Sonntag, 25. April 2010

Log2

It appears as if there will be a log2 filesystem fairly soon. The reason is compression, or rather some of the problems it created. In short, log2 will roughly double the random read performance for uncompressed data and speed up erases by a factor of 256 or thereabout.

Erases in normal filesystems are a fairly simple thing. Pseudocode would look roughly like this:
for each block in file {
free bytes
}


Once you add compression, things get a little more complicated. You no longer know the blocksize:
for each block in file {
figure out how many bytes the compressed block fills
free those bytes
}


And with the current logfs format, block size is part of a header prepended to each block. We only need two bytes of that header. But reading from the device always happens in a granularity of 4096 bytes, so effectively we have to read 4096 bytes per deleted block. And the result doesn't feel like a greased weasel on caffeine.

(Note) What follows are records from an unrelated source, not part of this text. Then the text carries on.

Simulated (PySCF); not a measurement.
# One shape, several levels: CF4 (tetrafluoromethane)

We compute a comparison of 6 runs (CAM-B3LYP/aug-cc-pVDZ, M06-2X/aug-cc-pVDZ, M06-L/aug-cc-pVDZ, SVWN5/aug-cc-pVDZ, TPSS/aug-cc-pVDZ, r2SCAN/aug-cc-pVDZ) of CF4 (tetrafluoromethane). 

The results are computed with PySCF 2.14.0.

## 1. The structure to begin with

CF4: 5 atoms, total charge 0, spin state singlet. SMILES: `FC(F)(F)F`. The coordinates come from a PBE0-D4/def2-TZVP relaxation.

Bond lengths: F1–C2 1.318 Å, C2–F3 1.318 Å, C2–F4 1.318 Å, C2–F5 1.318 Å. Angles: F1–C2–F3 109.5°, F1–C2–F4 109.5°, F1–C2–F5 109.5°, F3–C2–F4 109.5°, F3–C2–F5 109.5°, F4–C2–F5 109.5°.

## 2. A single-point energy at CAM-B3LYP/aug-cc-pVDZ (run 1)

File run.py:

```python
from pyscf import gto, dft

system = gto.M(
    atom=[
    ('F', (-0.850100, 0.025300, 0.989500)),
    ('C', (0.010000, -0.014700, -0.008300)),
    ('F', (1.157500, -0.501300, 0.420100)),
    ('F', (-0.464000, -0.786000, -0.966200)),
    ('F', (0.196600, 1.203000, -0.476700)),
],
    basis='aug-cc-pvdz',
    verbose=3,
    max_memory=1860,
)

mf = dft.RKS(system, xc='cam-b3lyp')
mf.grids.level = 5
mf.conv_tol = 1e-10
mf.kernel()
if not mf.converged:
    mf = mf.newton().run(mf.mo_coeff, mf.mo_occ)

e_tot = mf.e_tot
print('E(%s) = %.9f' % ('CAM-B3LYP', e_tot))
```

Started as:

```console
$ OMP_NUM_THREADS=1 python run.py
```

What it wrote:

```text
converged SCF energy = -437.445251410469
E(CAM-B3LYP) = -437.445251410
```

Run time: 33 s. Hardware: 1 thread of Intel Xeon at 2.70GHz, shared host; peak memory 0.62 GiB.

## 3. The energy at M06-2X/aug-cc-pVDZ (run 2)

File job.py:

So the solution will be to add those two bytes, and a couple of other fields from the header, to the block pointer in the indirect block. The whole block pointer will be 16 bytes, thus explaining the 256x improvement.

The random read problem is - again - caused by the 4096 byte granularity. With compression, data block will often span two 4096 byte pages. Uncompressed data will always do so, and rarely span three if you include the header. So reading a random block from a file usually requires reading two pages from the device. Bummer.

Solution is simple, align the data. One problem with aligned data is where to find the header. But since we just solved that problem two paragraphs up, things should be relatively simple. We shall see.

So why create a new filesystem and not just change the existing logfs? Well, mainly to prevent bugs that new and intrusive code always brings from interfering with people's existing filesystems. The ext family has set an interesting precedent in this respect.

Samstag, 3. April 2010

Flash errors

We all know that NAND flash will occasionally return errors and requires some form of ECC to deal with this problem. But additional details are hard to come by. Manufacturers are tight-lipped, ECC is often hidden from users and I don't know of any independent studies. So I have done my own. To generate data, I have rewritten flash with a test pattern of 0x55 (01010101 in binary) 100 times and read the data back. Whenever data was corrected by the driver, I noted the exact bit that was corrected. Raw results are here.

Several things stand out:
  • Almost always bits 0, 2, 4 and 6 are corrected. Only two exceptions exist among 21690 corrections.
  • A number of errors are related. There are four runs of 32 errors with similar offsets and incidence rate. A fifth run of 25 errors with low incidence rate exists.
  • Only 848 bits have ever been corrected out of a total of 128GiB.
While the first two details are likely particular to the flash chips used in this test, the last one gives us a useful insight. On average, each bit has a chance of 1:633M to be bad on any particular run. If bit errors were randomly distributed, we would expect each bad bit to be affected only once per 100 runs. But on average, the 848 bad bits were affected 25 times. The error rate increased from 1:633M to 25%.

In other words, it makes sense to keep statistiks of which bits required correction and how often. Anything that was corrected more than once is likely to be a manufacturing problem, not the infamous stray alpha particle. Avoiding affected areas is relatively cheap (as a percentage of storage lost) and can improve your data's life expectency.